Looks like North Korea wants to bring in some legal reforms. Oh wait:
The [Israeli] Ministerial Committee for Legislation approved a bill yesterday that would allow the state to prevent detainees suspected of security offenses from meeting with an attorney for up to one year.
The bill, introduced by Public Security Minister Yitzhak Aharonovitch, aims to keep lawyers from helping their clients “carry out offenses that endanger the security of the public or the state from within jail.”
If passed, the bill would authorize the prison director to prevent a detainee from meeting with an attorney for up to seven days, instead of the current maximum period of 24 hours. The commissioner of the Israel Prison Service would be able to extend the prohibition for up to 90 additional days, with the approval of the state prosecutor or deputy prosecutor, instead of the current maximum of five days.

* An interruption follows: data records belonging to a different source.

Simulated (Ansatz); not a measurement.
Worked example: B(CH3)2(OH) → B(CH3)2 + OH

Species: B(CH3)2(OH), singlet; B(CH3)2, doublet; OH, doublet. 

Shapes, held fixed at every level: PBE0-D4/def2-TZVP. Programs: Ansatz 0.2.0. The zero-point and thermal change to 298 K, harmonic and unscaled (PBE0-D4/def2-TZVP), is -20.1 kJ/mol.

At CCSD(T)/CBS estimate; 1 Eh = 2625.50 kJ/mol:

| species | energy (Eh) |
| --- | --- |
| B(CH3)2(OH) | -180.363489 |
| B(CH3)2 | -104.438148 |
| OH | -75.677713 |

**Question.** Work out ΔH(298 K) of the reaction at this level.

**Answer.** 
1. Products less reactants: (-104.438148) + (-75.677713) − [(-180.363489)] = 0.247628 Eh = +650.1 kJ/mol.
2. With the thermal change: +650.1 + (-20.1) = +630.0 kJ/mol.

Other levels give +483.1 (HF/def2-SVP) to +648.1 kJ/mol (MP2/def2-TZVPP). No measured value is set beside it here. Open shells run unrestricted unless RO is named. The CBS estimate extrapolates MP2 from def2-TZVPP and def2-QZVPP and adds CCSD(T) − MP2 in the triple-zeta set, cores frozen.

The district court could order additional extensions of the prohibition of up to six months at a time, for a total period of up to one year. The current limit is 21 days.
The Public Committee against Torture in Israel called the prohibition of client-attorney meetings a “mortal blow to the basic rights of Palestinian prisoners in Israel.”
According to the organization’s executive director, Ishai Menuchin, “The ministerial committee is trying to carry out a ‘surgical strike’ against human rights in a democratic society. We must not forget that even ‘security suspects’ have human rights.”